And then there were eight. As Qatar’s World Cup finally gives us all a day off, there’s a moment to pause and ponder. We’re 56 games down with just eight games and eight teams remaining. It still looks a wide-open tournament. But what gives each team cause for optimism and concern?
Louis van Gaal’s Oranje summer has been a highlight of this desert winter. In a tournament where so many of the contenders seem so evenly matched, the difference can come on the sideline. That’s where the Dutch have an advantage over probably all of the rest. Memphis Depay getting back among the goals is key. Virgil van Dijk finding renewed solidity alongside the excellent Nathan Ake bodes well too.
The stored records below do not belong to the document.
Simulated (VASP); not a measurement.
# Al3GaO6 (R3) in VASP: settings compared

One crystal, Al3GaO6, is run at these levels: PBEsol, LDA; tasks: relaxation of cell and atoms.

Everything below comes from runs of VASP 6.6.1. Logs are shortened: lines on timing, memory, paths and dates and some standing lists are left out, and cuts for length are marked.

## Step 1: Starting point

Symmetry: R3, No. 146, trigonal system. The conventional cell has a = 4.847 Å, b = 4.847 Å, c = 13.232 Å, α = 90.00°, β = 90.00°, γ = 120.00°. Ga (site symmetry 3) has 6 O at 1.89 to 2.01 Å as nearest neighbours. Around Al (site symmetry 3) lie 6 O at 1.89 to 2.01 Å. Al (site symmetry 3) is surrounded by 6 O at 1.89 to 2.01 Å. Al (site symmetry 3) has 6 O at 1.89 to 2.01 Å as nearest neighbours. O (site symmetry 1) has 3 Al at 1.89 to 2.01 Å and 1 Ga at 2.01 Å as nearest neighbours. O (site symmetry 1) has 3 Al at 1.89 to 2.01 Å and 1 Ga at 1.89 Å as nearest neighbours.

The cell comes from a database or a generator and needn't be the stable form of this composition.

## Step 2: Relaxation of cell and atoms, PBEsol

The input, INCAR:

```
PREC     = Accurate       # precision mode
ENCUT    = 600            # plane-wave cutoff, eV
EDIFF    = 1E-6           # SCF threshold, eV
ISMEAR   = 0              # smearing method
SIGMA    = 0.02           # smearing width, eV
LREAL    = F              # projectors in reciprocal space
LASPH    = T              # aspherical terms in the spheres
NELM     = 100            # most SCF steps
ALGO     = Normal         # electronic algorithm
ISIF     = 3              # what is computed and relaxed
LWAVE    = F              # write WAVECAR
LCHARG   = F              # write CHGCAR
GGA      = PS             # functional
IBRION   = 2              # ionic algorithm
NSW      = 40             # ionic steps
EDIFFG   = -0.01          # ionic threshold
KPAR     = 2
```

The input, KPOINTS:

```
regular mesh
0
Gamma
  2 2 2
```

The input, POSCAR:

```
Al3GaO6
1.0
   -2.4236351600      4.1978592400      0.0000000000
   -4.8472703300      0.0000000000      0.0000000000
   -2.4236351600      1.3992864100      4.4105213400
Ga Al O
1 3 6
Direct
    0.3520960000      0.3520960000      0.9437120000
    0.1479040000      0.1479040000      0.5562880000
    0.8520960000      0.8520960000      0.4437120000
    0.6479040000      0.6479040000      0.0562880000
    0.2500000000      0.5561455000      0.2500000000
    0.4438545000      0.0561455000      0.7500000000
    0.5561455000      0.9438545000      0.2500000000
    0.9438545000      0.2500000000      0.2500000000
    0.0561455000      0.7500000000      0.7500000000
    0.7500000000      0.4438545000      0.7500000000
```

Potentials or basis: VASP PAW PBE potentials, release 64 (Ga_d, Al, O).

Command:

Do they have enough quality? They have pieces for sure but enough to make it all the way to that piece of gold? We’re still not sure. Frenkie De Jong hasn’t found a perfect partner yet. Andries Noppert can surely not maintain such a nerveless transition to international football
To paraphrase the entire 90-minute commentary of BeIn Sport’s Arabic announcer last Saturday night: ‘Messi, Messi, Messi, Messi.” The little man is on a mission here and has thus far accomplished every step, even getting some help along the way, Julian Alvarez stepping forward as a worthy sidekick. Argentina have momentum and have harnessed the huge emotional heaviness of their nights here to connect the fans and team as one.
They’re undercooked. In hindsight, Group B was likely the World Cup’s weakest and Australia the least talented of all knockout teams. While Enzo Fernandez has dazzled, the midfield remains a concern and a class team will likely find holes there.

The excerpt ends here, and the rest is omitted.